So ... I guess I am a fogey

*dayum, * but there’re some old farts in here…

at 51 i guess i’ll have to settle for honorary old fogey.

the divemaster was born in 62 and he considers himself a boomer, albeit at the
tail-end of what is generally considered the boomer years which, iirc, was 1945 to about 1962. that sound about right?

i was born in '56, so i’m a heckuva lot closer to it than he is. and i simply ignore teenagers in general. it’s better that way for all of us. :stuck_out_tongue:

Wow! A little clique that will have me as a member!
Born a year after Pearl Harbour, I remember lots of things from 3 or 4 years old that my kids and grandkids refuse to believe actually happened.
Been fortunate enough to have waited until 30 to get married and to have 2 kids born 8 years apart, and now with grandkids around and more probably coming soon, I have been putting off fogeyhood.
I keep up with movies, games, and music through them, even when I don’t like what I see and hear.
I remember most how proud I was when momma let me make my first phone call. Pick up the giant handset and wait for that nice lady to say- “Operator, to whom would you like to be connected?” You see, we didn’t even have a number and the operator knew everyone in town. Later, our number was 888, easy to remember.
I remember calling home from the theater ( where the movie was 9 cents and you could watch it as many times as they showed it ), because it was raining. The operator told me " Honey, your momma isn’t home right now, she has gone to visit Mrs SoandSo, but I will ring her there and tell her to come pick you up, OK, Sweetie?"

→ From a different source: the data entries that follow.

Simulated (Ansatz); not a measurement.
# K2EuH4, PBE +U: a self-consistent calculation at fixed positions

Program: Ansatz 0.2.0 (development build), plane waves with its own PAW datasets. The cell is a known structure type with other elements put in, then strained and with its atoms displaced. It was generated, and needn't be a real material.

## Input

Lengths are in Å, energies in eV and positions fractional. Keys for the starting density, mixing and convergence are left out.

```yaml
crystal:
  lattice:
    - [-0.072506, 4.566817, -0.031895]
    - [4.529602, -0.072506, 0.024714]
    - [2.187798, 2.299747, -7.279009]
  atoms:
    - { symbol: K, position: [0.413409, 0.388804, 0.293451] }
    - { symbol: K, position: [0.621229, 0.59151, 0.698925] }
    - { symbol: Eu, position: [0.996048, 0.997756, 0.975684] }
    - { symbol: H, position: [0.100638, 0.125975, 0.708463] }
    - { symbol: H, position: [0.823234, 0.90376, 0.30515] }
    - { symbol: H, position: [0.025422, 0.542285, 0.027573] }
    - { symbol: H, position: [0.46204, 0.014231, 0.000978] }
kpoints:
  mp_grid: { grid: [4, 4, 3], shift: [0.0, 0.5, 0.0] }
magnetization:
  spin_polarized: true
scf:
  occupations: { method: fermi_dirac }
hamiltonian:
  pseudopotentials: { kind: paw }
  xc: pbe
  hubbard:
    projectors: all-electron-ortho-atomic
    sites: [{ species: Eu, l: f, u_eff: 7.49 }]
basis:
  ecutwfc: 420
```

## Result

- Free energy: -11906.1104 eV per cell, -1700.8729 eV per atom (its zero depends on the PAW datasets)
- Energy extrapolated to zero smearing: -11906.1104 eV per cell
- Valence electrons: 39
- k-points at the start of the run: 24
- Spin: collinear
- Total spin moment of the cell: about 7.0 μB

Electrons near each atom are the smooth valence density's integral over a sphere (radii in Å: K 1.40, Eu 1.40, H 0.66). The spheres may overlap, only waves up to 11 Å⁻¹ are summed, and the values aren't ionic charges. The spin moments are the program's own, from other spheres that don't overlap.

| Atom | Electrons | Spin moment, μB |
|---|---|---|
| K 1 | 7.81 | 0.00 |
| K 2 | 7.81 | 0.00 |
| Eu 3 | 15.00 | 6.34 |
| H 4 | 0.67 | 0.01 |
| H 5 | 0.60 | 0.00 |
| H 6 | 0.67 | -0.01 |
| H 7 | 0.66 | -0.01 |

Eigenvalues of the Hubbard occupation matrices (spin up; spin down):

I remember when “gas wars” involved tumblers and not Tomahawks. Hard to imagine how much money they were making at 29 cents a gallon.

I couldn’t afford the new LED watches and watched the prices of calculators kill the slider ruler market. My aunt uses her leather case for the later intrument for her camping knife.

I’ve stored data on 5 1/4" disks and bought a real modem which could transmit at 2400 baud.

One of my first fogey moments was when a party of kids keep up awake at the campground as they listen to Euro technobeat, and I couldn’t tell if they were listening to the same song all night or not.

If I could afford a lawn here in Tokyo, you would be damn sure that I’d keep you off it.

Ah, memories… I recall the matinee at the Park Forest theater was $1.25–and it had cartoons and previews (no newsreels, though). NO ads (thank god). I also recall getting 75 cents and hour, upped to a dollar, then $1.25 for babysitting. My first job was at a pizza place for $1.90/hour–minimum wage for 1977.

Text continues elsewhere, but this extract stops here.